Your child’s logic, reason and cooperation are sidelined in the heat of the emotion – it’s a time to connect, not reject.
But you need to take your cues from your child for how to do this.
This last part is crucial. Full of my own self-positive-parenting importance I strive to connect with my children as often as possible in a way that I see as correct, particularly when they are in distress. But this sometimes backfires.
My daughter was clearly not in a great place one evening after school last week – unbeknown to me at the time she’d had an argument with her best friend. The emotional fall out was making her defiant and resistant to anything and everything.
My response was to offer soothing and closeness. To be fair, I was kind of in her face, in the nicest possible way, and with the best of intentions. But what she actually needed was space.
So, even as I was trying to heal my child, we had yet another “I Hate You, Mom!” episode. This time, she stormed off upstairs and hid under her bed.
At this point her little brother, also tired, was needing my love and attention too. And my own already stressful day had left my energy and patience depleted. It took every ounce of my positive-parenting resolve to not yell back.
With much intentional effort, I walked calmly upstairs. I was committed to offer my daughter the support and connection I felt she needed.
But my daughter was not ready for me yet. She did not want me in her room.
It was hard to hear, but I took my cue to retreat for a short period, telling her I would return in a while.
After five minutes I came back. She was a little more open this time to my attempt to connect.
I showed my empathy, and acknowledged her feelings. I said her words hurt, and were disrespectful, and that’s not okay. l repeated our family mantra – ‘What you feel is always okay – it’s what you do with those feelings that counts.’
We reconnected with a chat and a hug.
The point here is that having expressed an extreme emotion a child will often need time to calm down. While they may need to do that alone, especially as they get older, they will generally look to the parent to create a path back to a safe place.
Follow your child’s lead.
Leave if they want you to, but always come back. And make it clear to them that they can come to you any time.

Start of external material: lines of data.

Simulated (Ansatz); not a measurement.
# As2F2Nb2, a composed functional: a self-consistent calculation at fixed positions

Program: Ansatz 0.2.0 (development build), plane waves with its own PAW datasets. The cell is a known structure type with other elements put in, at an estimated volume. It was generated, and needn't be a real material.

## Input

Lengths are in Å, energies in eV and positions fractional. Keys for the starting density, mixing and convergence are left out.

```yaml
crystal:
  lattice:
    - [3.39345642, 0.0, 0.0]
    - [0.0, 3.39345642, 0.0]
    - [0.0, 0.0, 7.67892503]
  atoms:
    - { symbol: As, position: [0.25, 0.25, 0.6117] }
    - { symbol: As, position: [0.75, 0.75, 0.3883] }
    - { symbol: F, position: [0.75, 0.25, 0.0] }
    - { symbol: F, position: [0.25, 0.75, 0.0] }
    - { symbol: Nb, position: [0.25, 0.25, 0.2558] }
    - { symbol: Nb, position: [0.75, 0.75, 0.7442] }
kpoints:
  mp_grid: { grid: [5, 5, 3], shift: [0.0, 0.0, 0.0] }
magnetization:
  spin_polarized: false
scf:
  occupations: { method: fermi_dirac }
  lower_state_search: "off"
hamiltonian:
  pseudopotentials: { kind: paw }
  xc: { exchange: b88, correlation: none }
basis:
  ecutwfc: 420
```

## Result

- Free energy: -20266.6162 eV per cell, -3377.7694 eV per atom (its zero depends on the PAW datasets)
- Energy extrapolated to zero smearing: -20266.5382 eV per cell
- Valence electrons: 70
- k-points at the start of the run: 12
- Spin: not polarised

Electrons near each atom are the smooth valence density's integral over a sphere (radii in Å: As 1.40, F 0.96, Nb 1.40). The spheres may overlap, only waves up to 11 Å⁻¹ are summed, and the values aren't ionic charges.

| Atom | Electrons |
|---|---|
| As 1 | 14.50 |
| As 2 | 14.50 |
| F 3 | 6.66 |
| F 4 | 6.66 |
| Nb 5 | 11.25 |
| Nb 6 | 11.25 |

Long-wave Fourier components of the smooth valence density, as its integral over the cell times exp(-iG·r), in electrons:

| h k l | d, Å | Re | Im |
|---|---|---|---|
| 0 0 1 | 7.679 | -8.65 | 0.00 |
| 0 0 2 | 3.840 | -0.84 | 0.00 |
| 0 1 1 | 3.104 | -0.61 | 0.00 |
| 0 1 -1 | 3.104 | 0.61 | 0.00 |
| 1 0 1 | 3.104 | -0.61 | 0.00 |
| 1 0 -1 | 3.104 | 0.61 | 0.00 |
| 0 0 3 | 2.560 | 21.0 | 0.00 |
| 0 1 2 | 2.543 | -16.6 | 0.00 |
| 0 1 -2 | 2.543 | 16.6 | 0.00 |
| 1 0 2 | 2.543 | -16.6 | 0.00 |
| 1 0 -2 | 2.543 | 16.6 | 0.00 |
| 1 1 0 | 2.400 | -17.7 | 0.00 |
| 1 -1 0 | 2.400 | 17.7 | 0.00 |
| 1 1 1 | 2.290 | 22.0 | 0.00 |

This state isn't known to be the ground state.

Be there to guide them when they are ready.
Talk it Out When The Emotions Have Calmed Down
When your child is emotionally melting down, the intellectual part of their brain is disengaged and no amount of discussion will help them see the hurt they cause you with those 4 simple words.
Wait until you have both calmed down and then have an honest discussion. Acknowledge their strong emotions and share how those words make you feel.
Watching this video by Casey O’Roarty at Joyful Courage with your child could be a great way to start this conversation. Not only does it explain what is going on when your child is full of emotions, but provides you that common ground to come up with alternate ways to respond the next time your child finds themselves in a similar situation.
Start Mending the Bridge: Your Side
All this while, as you keep the bridge between you and your child from collapsing and helping your child start healing themselves, you have pushed down on your own emotions and hurt. It’s time now to deal with that and heal yourself.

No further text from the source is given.